Many virtual reality games, at least in the short term, will be based on current rendering systems on the market today. On the one hand, this is a good thing in that it allows people to create compelling content quickly. On the other hand, these rendering systems weren’t built with VR in mind, and there are several challenges in getting the best performance and experience out of them. Through talking with people trying to integrate VR into their own rendering stacks, and through experimenting with different techniques myself, I’ve started gathering a list of gotchas that will hopefully help others as we move into this new realm.
Rendering stereo efficiently
The first issue is how to generate stereoscopic rendering efficiently. The easiest “bolt on” solution is to just invoke your rendering system twice, once per eye & viewport. However, there are a bunch of problems with this. Rendering a scene normally involves many different GPU pipeline states, switching between them as you switch between different materials, rendering techniques, etc… These state switches are expensive, and you end up having to do all of them again for the second eye. For example, this means a scene that has 100 different pipeline states now ends up switching between 200.
It is much, much, cheaper to switch a viewport and update a constant (view matrix) and redraw the same vertices using the same pipeline state that’s already loaded. This means if you pair up your rendering of objects and do both eyes back to back, per object, you get a very significant savings in performance. You only switch between the pipeline states as much as necessary, same as with a single eye.
Let’s look at an example to really make it clear what we mean:
Imagine your scene is made up of a few objects: a large piece of geometry representing a room rendered with pipeline state A, and a few skinned characters all rendered with pipeline state B, and a fire in the fireplace rendered with pipeline state C.
Traditionally, this would be rendered something like this, which is 3 state changes:
Set A, draw room. Set B, draw characters, Set C, draw fire.
The naïve, but easy, approach to rendering this scene in stereo is to do this:
Setup camera for eye 1, Set A, draw room. Set B, draw characters. Set C, draw fire.
Setup camera for eye 2, Set A, draw room. Set B, draw characters. Set C, draw fire.
That’s now 6 state changes, and if the vertices for the entire scene don’t all fit in VRAM, then we’ve possibly incurred a bit of paging activity as well as we rotate through all the data binding & unbinding it.
Here’s what a more optimal approach may look like:
Set A, setup eye 1, draw room, setup eye 2, draw room.
Set B, setup eye 1 draw characters, setup eye 2, draw characters.
Set C, setup eye 1 draw fire, setup eye 2, draw fire.

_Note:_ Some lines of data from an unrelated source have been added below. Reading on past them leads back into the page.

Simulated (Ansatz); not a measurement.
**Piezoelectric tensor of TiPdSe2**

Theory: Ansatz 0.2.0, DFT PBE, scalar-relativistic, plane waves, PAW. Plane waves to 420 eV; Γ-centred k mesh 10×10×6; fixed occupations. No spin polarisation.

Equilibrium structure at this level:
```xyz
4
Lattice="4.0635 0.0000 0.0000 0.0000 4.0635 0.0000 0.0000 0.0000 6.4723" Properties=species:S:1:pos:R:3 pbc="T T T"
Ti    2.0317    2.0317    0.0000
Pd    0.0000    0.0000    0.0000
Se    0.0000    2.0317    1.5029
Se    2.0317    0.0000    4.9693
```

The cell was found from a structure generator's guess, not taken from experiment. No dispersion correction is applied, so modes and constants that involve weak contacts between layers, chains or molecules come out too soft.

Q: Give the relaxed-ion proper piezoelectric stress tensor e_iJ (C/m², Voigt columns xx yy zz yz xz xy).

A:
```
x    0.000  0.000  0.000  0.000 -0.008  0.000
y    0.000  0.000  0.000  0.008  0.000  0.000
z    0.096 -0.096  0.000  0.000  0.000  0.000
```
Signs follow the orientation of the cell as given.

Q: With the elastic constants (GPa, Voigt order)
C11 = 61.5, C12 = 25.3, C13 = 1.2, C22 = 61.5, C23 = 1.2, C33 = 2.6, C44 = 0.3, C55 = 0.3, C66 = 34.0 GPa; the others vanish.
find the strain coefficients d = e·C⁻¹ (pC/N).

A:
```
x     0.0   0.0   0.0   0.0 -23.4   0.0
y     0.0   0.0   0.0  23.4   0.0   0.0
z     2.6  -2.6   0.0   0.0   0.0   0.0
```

Here, we still only go through 3 state changes and we continue to leverage the vertices as they are already bound. This makes a tremendous difference in more complicated scenes. The only drawback is that you now have to pass enough information throughout your rendering pipeline to know how to setup both eyes & viewports, as opposed to just a single camera.
It may be tempting to just treat each eye as its own individual camera, but this poses several problems. The first is that usually you determine which objects to render based on the camera. While it would certainly work to run the visibility determination logic and generate a list of objects to render per eye, it’s also incredibly inefficient. The vast majority of the two lists would be the same, with only a few items unique to one eye or the other. It is usually much better to build a “fattened” view frustum which encompasses both eyes, and use that to do a single visibility culling pass. This list generated should then be used for both eyes. There will sometimes be a handful of objects that may have only been visible out of the corner of 1 eye, and will not generate any pixels for the other eye, but these are corner cases and conservative. This will generate the proper image, and saves a tremendous amount of processing time on the CPU.
Level of Detail (LOD)
Similar to visibility determination, determining LOD levels on a per-camera basis is the norm. However, this causes problems if you pick LOD on a per eye basis. An object that is out on the far left or far right of view might be on the boundary of two detail levels based on your current position. Such that one eye would pick level X, and the other eye level X + 1. If you have good blending between LODs, this may not be very obvious, but it’s still undesirable. The solution, again, is to just use a single fattened camera view with a single average position of the two eyes to do the LOD determination, and then use the results for both eyes.
Through my experimentation, it appears something about rendering an image in stereo makes the effect of normal maps diminish significantly. Normal maps occupying a small amount of view space (such as small items in the distance) look fine, but large walls and surfaces up close really start looking quite flat and cheesy with normal maps looking like their just cheaply painted onto the surface (which is in fact, exactly what they are J). I’m not sure why, but I suspect it has to do with the discrepancy between the true depth of the surface your eyes perceive and the fake perturbations the normal map is trying to impose. I believe actual displacement techniques, such as displacement maps, and tessellation will start becoming more popular as build more rich VR experiences. I also hope this means we can push on the GPU venders to finally fix their tessellation engines, as most have performance issues and inefficiencies.
View dependent lighting
It seems logical that view dependent computations, such as that for specular highlights or reflections, would benefit from using a per eye view vector. However, in practice this actually looks odd and I’m not sure why. In my experience, using separate view vectors per eye for rendering specular highlights makes the final lighting or reflected image look blurry and incorrect. Using a single view vector from the average or “middle” eye generally seems to look much better, even if it feels physically incorrect. I need to do some more research and experimentation here to see what’s going on, but for now my recommendation is to use a single vector to get a better looking output. But certainly try both and see which works best for you particular setup.
That’s it for now, I wanted to keep this post fairly short and just summarize a few things that may help people building content for VR. I’ll continue to document additional issues as I run into them, or hear about others running into them in the future. Good luck on getting your content on to the VR platform, and please let me know if you have additional questions or comments.